The news: Tuesday is Election Day, when millions of Americans will go to the polls to vote in the midterm elections. As campaign season comes to a close, what candidates have left out can be as telling as what they're stumping for.
For many observers, this year's election is really a "referendum on nothing," a vague, inarticulate struggle over abstract issues that don't really impact Americans at all. A new poll from CNN/Opinion Research, in fact, shows not one issue is seen as "extremely important" by a majority of Americans, the first time that's happened since before the Great Recession. And this is glorious for Democrats and Republicans, who can make the midterms about their own pet issues (the Islamic State is invading from Canada!) rather than the ones that actually affect a majority of Americans.
With this in mind, here are some of the issues that should be driving the national conversation instead of an endless array of negative ads and scare tactics, and issues that politicians would rather you not focus on.

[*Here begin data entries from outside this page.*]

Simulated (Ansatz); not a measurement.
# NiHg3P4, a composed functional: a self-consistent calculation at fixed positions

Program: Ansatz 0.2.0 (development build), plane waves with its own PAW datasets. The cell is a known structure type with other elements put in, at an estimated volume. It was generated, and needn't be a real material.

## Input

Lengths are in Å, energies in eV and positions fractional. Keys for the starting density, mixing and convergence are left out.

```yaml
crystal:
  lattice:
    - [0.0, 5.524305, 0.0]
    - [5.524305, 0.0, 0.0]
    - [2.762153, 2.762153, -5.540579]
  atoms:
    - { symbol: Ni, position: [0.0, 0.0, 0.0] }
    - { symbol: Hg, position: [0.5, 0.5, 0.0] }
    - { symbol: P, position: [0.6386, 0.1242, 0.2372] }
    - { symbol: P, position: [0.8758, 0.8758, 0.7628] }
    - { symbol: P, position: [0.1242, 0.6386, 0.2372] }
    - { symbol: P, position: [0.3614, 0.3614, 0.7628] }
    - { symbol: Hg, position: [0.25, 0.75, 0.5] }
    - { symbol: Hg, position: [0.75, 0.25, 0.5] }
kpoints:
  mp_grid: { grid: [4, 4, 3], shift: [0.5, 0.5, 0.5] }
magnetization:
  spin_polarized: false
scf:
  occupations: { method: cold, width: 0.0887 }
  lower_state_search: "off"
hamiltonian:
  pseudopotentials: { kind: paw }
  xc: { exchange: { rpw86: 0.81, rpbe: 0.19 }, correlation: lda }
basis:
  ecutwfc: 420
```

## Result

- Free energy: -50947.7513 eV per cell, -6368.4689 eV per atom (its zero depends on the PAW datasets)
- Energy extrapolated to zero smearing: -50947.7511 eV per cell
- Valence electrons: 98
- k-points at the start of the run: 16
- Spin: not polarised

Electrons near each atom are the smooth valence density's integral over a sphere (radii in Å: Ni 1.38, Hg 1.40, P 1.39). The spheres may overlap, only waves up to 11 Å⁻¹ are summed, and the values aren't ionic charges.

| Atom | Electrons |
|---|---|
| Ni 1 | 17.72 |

Anonymous campaign donations by corporations are skyrocketing.
This year is, as MacLean's Luiza Ch. Savage wrote, "a battle of billionaires." OpenSecrets estimates that total spending this year will reach an astonishing $3.66 billion, and Executive Director Sheila Krumholz told the Los Angeles Times that "As the post-Citizens United campaign finance system matures, we're seeing evidence that the traditional campaign apparatus has been overtaken by shadow counterparts."
What's more, undisclosed "dark horse" spending may play a major role in the most competitive battleground states. The New York Times reports that tens of millions of dollars in ads and negative telephone calls from murky sources are flooding into politics in the last stretches of the 2014 campaign season, pushing outside spending "to an average of at least $20 million a day last week. Total spending on Senate races reached $200 million in October alone, significantly more than in the same period before the 2010 midterms."
Many of these groups only exist to splurge cash for a few weeks and disappear entirely; the New York Times reports that 18 groups that did not exist in September spent $9 million alone through Oct. 30; 90 groups didn't spend any money until October.
This splurge in outside spending is inevitably linked with the next point:
Politicians no longer care about your opinion.
It turns out, politicians mostly care about major interest groups and the opinions of the very wealthy. The above charts from researchers Martin Gilens and Benjamin Page illustrate that "the preferences of the average American appear to have only a minuscule, near-zero, statistically non-significant impact upon public policy," meaning big corporations, the rich and major interest groups are by far the biggest drivers of what happens in D.C.
"Basically, average citizens only get what they want if economic elites or interest groups also want it," as Vox's Andrew Prokop explained. "Specifically, if fewer than 20% of wealthy Americans supported a policy change, it only happened about 18 percent of the time. But when 80% of them were in support, the change ended up happening 45% of the time. There's no similar effect for average Americans."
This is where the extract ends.